Raiders Nation casts shadow over Chargers

SAN DIEGO-Raiders Nation run deep. So does the motto “Just win, baby,” spawned by the late Al Davis. That’s what the Oakland Raiders had in their hip pocket when they defeated the San Diego Chargers, 19-16, Sunday at Qualcomm Stadium.

By beating the Chargers for the fourth time in a row, the Raiders(11-3)  needed to call on the ghosts of winning by any means necessary, while relying on a defensive roster lined up with one playmaker after another. That’s why they’re in the hunt for the AFC West title and home field advantage throughout the playoffs.
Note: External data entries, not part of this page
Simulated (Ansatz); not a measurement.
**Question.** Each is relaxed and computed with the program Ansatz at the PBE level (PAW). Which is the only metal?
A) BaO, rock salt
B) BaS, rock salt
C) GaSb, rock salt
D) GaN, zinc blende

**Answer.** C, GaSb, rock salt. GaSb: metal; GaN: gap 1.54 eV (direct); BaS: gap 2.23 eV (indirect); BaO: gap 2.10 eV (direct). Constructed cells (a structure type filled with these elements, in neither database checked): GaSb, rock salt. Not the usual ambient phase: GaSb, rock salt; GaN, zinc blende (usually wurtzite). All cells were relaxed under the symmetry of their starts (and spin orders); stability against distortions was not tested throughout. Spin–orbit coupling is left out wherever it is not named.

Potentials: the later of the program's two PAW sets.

Chargers defenders converge on Oakland’s Jalen Richard (30). Photo by Leon Bennett/

“We are still growing as  group, still figuring things out,” said Raiders linebacker Malcolm Smith. “We have a lot of talented players and I think  we are finally gelling the right way and hopefully, we will continue to. It is one of those things where you want to get hot at the right time and hopefully we will continue to do that.”

The Chargers have not been afforded that luxury this season after being hit with key players going down to devastating injuries. The fact the Chargers have been able to stick around at the end of games and compete the way they have is a testament to the coaching staff and the type of players the Chargers (5-10) have.

But in a results-oriented sport, moral victories mean little, said Chargers defensive back Casey Hayward.

“That’s a good job  by our defense,” Hayward said. “Week in and week out we talk about creating turnovers and getting the offense the ball back. But at the end of the day we didn’t win the game-no moral victories.”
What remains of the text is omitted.